Scholar Interviews

Did your research lead to a new interpretation?

Transcription

There are three basic interpretations of 1989. There is the economic interpretation-- the sort of systemic, economic-political nexus that just Communism fails to work. There’s the issue involving the pressure from Gorbachev as well as opening to the West and so on that are sort of related. And there’s the intellectual ideas aspect.

All three of those are accurate but they’re not sufficient. They’re not sufficient because they don’t help us understand the events themselves of 1989.

The way I would think of it is this: if we imagine a demonstration on the streets of Poland during the late winter and spring of 1989, for example, or later that year, the demonstrations in Hungary or then Prague and Bratislava and we think, okay, how and why are people on the streets.

Now, the problem with the economic explanation is that that’s a long-term thing and it simply does not make sense that people having endured for so many years the difficulties of living in the system, would one day say “that’s it, I’m going out on the street” and “I can’t take this anymore.” You might one day slam down the newspaper and say “I need to be involved someway and look for a movement” but you’re not going to, that day say, “all right, that’s it, I need to go to a demonstration.”

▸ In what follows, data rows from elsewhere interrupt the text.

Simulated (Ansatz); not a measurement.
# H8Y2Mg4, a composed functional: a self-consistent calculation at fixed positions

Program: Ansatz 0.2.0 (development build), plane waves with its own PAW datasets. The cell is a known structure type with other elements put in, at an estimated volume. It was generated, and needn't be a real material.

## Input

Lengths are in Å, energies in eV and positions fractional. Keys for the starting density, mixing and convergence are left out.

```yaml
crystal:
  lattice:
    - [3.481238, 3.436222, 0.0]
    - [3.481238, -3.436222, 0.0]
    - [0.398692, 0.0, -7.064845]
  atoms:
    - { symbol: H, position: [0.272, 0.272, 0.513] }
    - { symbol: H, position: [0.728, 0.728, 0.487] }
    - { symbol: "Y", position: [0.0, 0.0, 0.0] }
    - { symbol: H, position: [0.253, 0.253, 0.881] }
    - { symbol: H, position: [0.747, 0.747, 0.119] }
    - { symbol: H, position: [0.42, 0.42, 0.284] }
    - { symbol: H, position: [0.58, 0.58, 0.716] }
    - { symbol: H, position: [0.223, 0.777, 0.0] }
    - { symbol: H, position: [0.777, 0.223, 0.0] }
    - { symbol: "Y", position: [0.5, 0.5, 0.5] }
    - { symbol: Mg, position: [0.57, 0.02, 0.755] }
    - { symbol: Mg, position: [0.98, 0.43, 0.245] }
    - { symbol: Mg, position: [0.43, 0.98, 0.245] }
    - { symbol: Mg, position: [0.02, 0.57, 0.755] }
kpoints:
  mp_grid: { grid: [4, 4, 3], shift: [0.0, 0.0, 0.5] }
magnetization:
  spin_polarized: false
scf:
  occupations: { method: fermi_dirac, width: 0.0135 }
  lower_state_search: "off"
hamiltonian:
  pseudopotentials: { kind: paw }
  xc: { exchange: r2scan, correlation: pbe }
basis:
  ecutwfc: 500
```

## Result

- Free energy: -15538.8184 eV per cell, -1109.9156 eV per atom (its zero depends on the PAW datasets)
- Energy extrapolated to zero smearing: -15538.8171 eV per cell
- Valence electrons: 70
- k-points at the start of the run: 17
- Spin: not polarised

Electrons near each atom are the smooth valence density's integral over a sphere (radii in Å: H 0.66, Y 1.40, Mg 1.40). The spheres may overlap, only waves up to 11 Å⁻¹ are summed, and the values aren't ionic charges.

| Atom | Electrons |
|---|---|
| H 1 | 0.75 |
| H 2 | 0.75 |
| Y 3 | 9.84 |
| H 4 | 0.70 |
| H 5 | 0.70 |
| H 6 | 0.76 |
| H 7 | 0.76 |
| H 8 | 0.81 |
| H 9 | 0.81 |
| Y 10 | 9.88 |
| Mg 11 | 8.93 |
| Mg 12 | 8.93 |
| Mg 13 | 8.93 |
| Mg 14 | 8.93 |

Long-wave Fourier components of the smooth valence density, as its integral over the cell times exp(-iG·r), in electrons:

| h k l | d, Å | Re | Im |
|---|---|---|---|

Intellectual ideas—most people were not aware that Havel or Michnik or Konrad were writing these essays. Most people hadn’t read them and it’s difficult to imagine how they would be so immediately influenced, right? We were talking about events that happened very quickly in 1989. They’re powerful ideas, but they’re not the ones that are going to get people out onto the streets.

As for the reform Communists or for that matter, the influence of western leaders, that’s just impossible to imagine that people would say, “Gorbachev is favorable towards change in Eastern Europe. I realize that now.” “If I go out onto the streets today, the U.S. or West Germany or whatever will come to my aid.” None of those make sense and if we want to understand how people get from accommodating to a Communist system to being willing to oppose it, we need something more immediate and concrete.

So none of those explanations get us there. They certainly could factor into people’s understanding, but they don’t get people onto the streets. And that’s where the younger generation, with these new types of social movements that are locally focused, concretely focused, are also based on an idea of kind of personal example. I stand up in order to show that it is possible and that I am not afraid to do so and that actually and this is also of course important if you have people who are brave like that and they stand up and they are shot, then that’s not an encouragement in any way. But if people stand up and it turns out that they get detained briefly or a couple of blows to the back but they stand up again. That is inspiring, and that path does get people out into the streets. This fourth explanation is the only one that gets us to the popular participation of 1989.